MAINT: AVX512 implementation with intrinsic for float64 input np.exp() by xiegengxin · Pull Request #15648 · numpy/numpy

xiegengxin · 2020-02-26T03:05:06Z

Because only float32 exp function has been implemented with avx512 intrinsic in numpy. When input is np.float64, np.exp() still using scalar version. I’ve implemented float64 exp function with avx512 intrinsic. The algorithm is described in ‘Tang, P.T.P., “Table-driven implementation of the exponential function in IEEE floating-point arithmetic,” ACM Transactions on Mathematical Software, vol. 15, pp. 144-157, 1989.’ Read here

I measured the execution time of np.exp by using timeit package. The test data is a 2*1024*1024 1-d array generated by np.random.randn(), and np.exp() is executed 16 times. The avx512 implementation is about 2.5x faster than the scalar version. I tested it on Centos8, and the CPU is Intel(R) Xeon(R) Platinum 8280L CPU @ 2.70GHz.

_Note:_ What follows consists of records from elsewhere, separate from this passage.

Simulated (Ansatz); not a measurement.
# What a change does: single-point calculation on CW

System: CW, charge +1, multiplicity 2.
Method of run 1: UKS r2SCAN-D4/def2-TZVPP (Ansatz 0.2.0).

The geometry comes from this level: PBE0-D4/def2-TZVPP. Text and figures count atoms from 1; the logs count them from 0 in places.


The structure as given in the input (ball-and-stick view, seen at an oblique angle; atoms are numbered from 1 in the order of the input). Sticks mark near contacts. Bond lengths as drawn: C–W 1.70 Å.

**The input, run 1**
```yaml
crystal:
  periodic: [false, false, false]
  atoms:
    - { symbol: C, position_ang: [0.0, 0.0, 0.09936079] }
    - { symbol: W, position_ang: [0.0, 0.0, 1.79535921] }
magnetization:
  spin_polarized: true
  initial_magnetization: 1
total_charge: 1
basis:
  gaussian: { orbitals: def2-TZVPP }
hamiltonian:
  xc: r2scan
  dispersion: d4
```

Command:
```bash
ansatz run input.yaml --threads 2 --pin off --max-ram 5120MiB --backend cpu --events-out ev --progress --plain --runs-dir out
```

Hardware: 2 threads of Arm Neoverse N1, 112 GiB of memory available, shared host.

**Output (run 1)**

function	avx512	scalar version(libm)
time(s)	0.09	0.229

Tang’s paper has proved the accuracy of his algorithm is less than 0.77 ulp. I provided 104 accuracy test data in numpy/core/tests/data/umath-validation-set-exp, the accuracy test show that none of them is larger than 1 ulp.

numpy/core/src/umath/simd.inc.src

mattip · 2020-02-26T11:56:53Z

Cool. A few questions:

Does this show up in the benchmark suite (python -mpip install asv virtualenv; python runtests.py --benchmark-compare HEAD)?
How much larger does the _multiarray_umath.so module grow with this code addition? We are a little concerned about code bloat.
This reimplements a new algorithm. Can there be any code share with the float32 version?
How did you generate the "correct" answers for the accuracy tests?

xiegengxin · 2020-02-27T06:12:35Z

Cool. A few questions:

Does this show up in the benchmark suite (python -mpip install asv virtualenv; python runtests.py --benchmark-compare HEAD)?

How much larger does the _multiarray_umath.so module grow with this code addition? We are a little concerned about code bloat.

This reimplements a new algorithm. Can there be any code share with the float32 version?

How did you generate the "correct" answers for the accuracy tests?

With this PR, the _multiarray_umath.so is 23494216 Bytes, and without this PR, it is 23456872 Bytes. It's size has grow 37344 Bytes.
The output data in accuracy test is generated by libm.
The range reduction and Polynomial approximation is different from float32 version, also the data type is different. If it is necessary, I'll try to share some codes with float32 version to make the code shorter.

For the first question, I run python runtests.py --benchmark-compare HEAD, but there print 'runtests.py: error: unrecognized arguments: --benchmark-compare'.

mattip · 2020-02-27T06:34:11Z

For the first question, I run python runtests.py --benchmark-compare HEAD, but there print 'runtests.py: error: unrecognized arguments: --benchmark-compare'.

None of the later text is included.